I am not an ideal man

I am a man. Period. With all the fallibilities and weaknesses that accompany a man, I exist. I do not claim to be the perfect or ideal man. In the entire history of human kind, there has been only one perfect / ideal man - the supreme being if you will and that was Prabhu Sri Ramachandra.

And even he was unable to make everyone happy all the time and be ideal all the time. When he was an ideal son, he was not an ideal brother or ideal husband. When he was an ideal husband, he was not an ideal ruler... and so on.

I have never claimed to being perfect or ideal, but I do claim is that I am a good man and my heart is in the right place. Even if I am unable to convey my feelings and thoughts clearly at times, I never have bad intentions for anyone. Ever.

I have tried to be a good husband, a good father, a good son, a good son-in-law, a good brother and a good friend. But recently I have realized that I have failed miserably in everything. Possibly because, I have confused myself with the definition of good and ideal. It is OK to feel sad, angry and let down. It is also OK to not meet expectations every time as long as you are clear and upfront about it as to why you are doing what you are doing.

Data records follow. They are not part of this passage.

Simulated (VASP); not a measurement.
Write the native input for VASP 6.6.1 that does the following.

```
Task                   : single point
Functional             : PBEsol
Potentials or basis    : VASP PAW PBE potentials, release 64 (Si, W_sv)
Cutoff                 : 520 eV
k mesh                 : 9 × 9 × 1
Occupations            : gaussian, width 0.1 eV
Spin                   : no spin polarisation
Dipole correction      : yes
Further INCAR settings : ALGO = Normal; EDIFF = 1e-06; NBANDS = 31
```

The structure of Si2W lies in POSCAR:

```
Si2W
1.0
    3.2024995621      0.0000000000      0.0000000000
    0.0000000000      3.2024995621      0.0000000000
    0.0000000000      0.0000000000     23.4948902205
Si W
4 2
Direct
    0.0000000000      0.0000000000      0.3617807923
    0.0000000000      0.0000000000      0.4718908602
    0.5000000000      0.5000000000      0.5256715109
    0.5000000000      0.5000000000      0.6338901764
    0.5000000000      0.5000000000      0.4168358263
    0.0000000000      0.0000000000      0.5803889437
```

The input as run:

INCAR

I always felt that I cannot let anyone down and I have to ensure that I meet everyone's expectations else, I will lose my reputation and ruin my relation with whoever had the expectation. No. That's not right. If the relation is so weak so as to break / ruin based on one transgression, then it was not a real and strong bond in the first place. I also know that all the interactions need to be transactional, but also realize that it is not possible for people to not remember earlier transgressions and treat every interaction as independent. But I think there is a limit to how long these things will be stretched and a person reminded of past errors.

As a man with fallibility, I am bound to make mistakes - To err is human - but it is also equally true that - to forgive is divine - In forgiveness, both sought and given is where we find true peace and love.

Husband’s mother, wife’s father…

This is a relationship conundrum which I think most of the married folks out there can relate with. When I got engaged with my wife and I looked around and saw my friends' behaviors as well, I realized that regardless of the situation at the home, in the relationship between a husband and wife, the husband's mother and the wife's father is the dominant personality. Whether the person's personality is strong / dominant or not in reality, but the perception in a marriage is always the same. I always used to think, why is it always like this only.

I have been thinking about this for the past 15-16 years and suddenly I had a sort of epiphany and things suddenly got very clear. No matter how much a person loves his or her sweetheart, this conflict or situation if not a conflict will always arise in the relationship. According to me, there's a simple reason for this. For every boy, his mother is his role model for a woman and for every girl, her father is her role model for a man. Subconsciously we are all comparing whoever we interact with, with our role models. For every action a partner in a relationship takes, it is instantaneously and perhaps sub-consciously compared with the person's role model. "How my mother would have done this?" or "How my father used to do this?" While this is unfair for the person being compared, the stark reality of the situation is that it exists and there is no running away from it.

Do I know how to resolve the situation? Absolutely not. I do not claim to have an answer to this conundrum. My aim was to merely share the epiphany that I had and hope that it helps someone. We cannot hope to change the subconscious mind of a person, but the best that we can do is probably understand the person's perspective a little bit and in that process make the relationship more enjoyable and fulfilling.